WELCOME TO An Entertainment Site for Scottish Country Dancers - Enjoy the curated selection of theme-related dances for celebrations and holidays, or find a dance associated with a special calendar day, or EVEN your own birthday!
Scrabble Day
Apr 13
Other Scottish Country Dances for this Day
Today's Musings, History & Folklore
"Jeff is the annoying kind of Scrabble player who plays a lot of obscure two-letter words that shouldn’t count but for whatever reason are considered legitimate. My father is the annoying kind of Scrabble player who takes hours with his turn and then plays deliberately misspelled words that no one has the heart to call him out on. I am the perfect Scrabble player, both serious and considerate. Obviously I lost by a lot."
~ September Girls, Bennett Madison, 2013
Scrabble, a relatively new game invented in 1938, has clubs and tournaments played in all parts of the world in many native languages. World records for high scoring games, words, and overall duration abound. In August 1984, Peter Finan and Neil Smith played Scrabble for 153 hours at St. Anselm's College, Birkenhead, Merseyside, setting a new duration record. A longer record was never recorded by Guinness Book of Records, as the publishers decided that duration records of this nature were becoming too dangerous and stopped accepting them. There is an online forum dedicated to an examination of a Scrabble gram in Scots-Gaelic that has derived a scheme with 100/104 tiles, with lively discussion of digraphs and diacritical marks. Shockingly, Gaelic is not a legal word in the Scrabble Dictionary!
The XYZZY
Although not a real word, if "XYZZY" had been, it would have definitely made the 10 top English scoring scrabble words! This dance, devised by Sue McKinnell was inspired by an adventure game which started with the description "You are in a maze of twisty little passages all alike ..." and has a version for both three and four couples.

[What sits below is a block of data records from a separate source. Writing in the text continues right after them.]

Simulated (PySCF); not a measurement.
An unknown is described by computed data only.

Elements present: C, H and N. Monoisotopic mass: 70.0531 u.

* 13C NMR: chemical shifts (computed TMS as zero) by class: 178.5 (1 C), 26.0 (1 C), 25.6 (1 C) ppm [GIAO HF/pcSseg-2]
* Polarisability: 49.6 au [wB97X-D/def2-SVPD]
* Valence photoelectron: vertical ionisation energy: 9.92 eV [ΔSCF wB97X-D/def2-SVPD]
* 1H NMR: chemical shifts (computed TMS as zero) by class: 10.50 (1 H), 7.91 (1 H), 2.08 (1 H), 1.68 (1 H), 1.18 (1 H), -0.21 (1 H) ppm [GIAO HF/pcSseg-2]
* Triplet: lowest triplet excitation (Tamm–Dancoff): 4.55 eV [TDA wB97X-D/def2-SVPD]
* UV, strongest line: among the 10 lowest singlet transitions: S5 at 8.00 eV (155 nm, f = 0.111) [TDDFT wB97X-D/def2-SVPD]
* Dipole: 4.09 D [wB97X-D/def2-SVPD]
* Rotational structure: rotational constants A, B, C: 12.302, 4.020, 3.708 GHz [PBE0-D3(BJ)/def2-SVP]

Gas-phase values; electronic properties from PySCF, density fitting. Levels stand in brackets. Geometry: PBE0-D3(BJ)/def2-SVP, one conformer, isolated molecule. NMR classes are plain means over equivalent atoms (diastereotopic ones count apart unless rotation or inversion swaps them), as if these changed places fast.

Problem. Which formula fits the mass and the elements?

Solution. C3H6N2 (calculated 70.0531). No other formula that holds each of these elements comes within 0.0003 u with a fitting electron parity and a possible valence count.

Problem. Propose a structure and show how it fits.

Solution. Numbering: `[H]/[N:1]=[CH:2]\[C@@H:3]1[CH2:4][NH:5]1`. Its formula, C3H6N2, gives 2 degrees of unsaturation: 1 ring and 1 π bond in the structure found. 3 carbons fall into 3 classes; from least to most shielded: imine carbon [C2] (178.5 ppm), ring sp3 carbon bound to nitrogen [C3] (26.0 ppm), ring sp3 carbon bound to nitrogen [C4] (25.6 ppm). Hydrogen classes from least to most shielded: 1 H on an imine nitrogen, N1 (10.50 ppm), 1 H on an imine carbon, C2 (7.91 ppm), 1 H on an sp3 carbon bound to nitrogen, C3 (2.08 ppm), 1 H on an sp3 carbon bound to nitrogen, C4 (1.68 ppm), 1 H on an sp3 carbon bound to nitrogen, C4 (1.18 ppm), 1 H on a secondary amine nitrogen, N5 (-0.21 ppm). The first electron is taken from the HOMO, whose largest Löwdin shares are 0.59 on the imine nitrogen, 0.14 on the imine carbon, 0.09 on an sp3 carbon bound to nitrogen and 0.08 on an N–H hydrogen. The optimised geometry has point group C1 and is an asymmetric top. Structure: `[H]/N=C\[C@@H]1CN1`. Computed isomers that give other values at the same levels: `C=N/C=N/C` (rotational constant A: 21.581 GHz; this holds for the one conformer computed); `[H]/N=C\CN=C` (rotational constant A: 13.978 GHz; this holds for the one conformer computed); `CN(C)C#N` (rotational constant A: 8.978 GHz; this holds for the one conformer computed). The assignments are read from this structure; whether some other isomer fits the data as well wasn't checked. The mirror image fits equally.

To celebrate National Scrabble Day, the best you can hope for is to come up with the word"Oxyphenbutazone."
Oxyphenbutazone (a non-steroidal anti-inflammatory drug) is also the word that, in a single play, can give the highest possible score on a Scrabble board. The chances of it ever coming up are slim as you’d need to join all seven of your tiles with eight already on the board across three triple word scores. Still, it’d be worth waiting for, as it would score 1,778 points.